Im a guy with a rape fantasy that has nothing to do with hurting girls
I've heard a lot about female rape fantasy's being okay because they aren't actually about rape. Well I'm a guy with a rape fantasy. That said, I don't want to have sex with any woman who doesn't want to have sex with me. My fantasy isn't about hurting women and the few times I've gone too far with a girl have made me really tense and jittery around women for some time after, I tend to err on the side of caution because I'm already physically intimidating. I think it still is a power trip though. Here it is, the bare bones of it at least, a caricature of the rape fantasy I don't feel the least bit ashamed of but which is almost impossible to act out safely.
A girl I've been wanting to have sex with has been flirting with me for some time now, it's been building up for a while and we're both clearly interested. She comes over to my place or invites me over to hers. However it happens, booze conversation, whatever we end up kissing and it escalates. She wants it but for whatever mental reason feels she should say no. May be she's afraid of being shamed, maybe she is afraid I just want to hit and quit, whatever the reason the point is that she has an internal mental conflict and she's on the edge decision-wise. This is the point. Here I'm supposed to back away or just not elevate it to sex,but in the fantasy I do. I don't say anything, kiss her and go for it. She's startled and wide eyed at first but soon STARTS TO ENJOY IT. That's critical, I'm not so much making her decision as I am making her experience what she really wanted the whole time. From there it's all consensual and she leaves of happy that I did what I did.
I've analysed myself and figured out where this fantasy comes from. I lost my virginity pretty late, 20. I had a few chances to have sex prior to that where I was alone in the room with the girl who was obviously attracted to me. I'd just act friendly and over think myself into paralysis; "does she want to or not?", "am I reading this wrong?", "I don't want her to get the wrong impression, I'm not a douche bag". All the while all of their signals would become unintelligible to me until I'm leaving their room hours later confused and still a virgin. Happened 3 times and those girls never seemed interested in me afterwards, it was one shot and done.

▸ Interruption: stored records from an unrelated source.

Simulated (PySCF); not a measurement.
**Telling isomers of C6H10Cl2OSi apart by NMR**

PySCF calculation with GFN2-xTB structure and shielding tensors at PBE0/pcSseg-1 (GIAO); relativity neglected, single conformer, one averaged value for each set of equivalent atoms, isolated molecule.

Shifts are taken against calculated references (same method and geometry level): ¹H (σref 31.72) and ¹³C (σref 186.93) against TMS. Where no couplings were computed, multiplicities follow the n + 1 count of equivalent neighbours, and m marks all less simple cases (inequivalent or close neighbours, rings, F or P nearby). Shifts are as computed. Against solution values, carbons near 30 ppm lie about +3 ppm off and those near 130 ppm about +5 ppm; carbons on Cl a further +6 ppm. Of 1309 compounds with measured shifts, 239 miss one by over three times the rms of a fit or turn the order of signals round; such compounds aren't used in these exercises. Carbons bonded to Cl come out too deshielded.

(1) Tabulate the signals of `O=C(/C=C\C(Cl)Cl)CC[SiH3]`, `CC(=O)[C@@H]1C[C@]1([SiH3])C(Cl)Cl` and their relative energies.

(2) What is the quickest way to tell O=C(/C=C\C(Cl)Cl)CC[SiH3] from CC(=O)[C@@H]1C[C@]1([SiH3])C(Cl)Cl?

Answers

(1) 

The fantasy comes part from me wanting to be able to make a clear sexual decision confidently where everything just goes well without all the needless over thinking and hyper awareness on my end and part from a projection of my past conflicted self onto her. When I was in those situations I remember thinking, god I wish she would just DO SOMETHING sexual so I'll know. I took the consent thing pretty seriously at the time and while I knew straight up asking if they wanted to have sex would be weird I hoped there would be some other sort of obvious confirmation, which there never was. I was also very aware that there was no "point of no return" and that no matter how good things were going I should pay attention because "Stop" could come at any moment.
So what do you think? Am I a creepy rapist or nah? P.S. I've managed to get past this and have sex a few times since. Sometimes I've gone a little too far with girls (unwanted second base while kissing) but far more often I've backed off perhaps a bit early (stopping a sexy massage when she asked me to and having her stare at me dissapointedly), I've just accepted that either may happen and that's that. The fantasy persists though.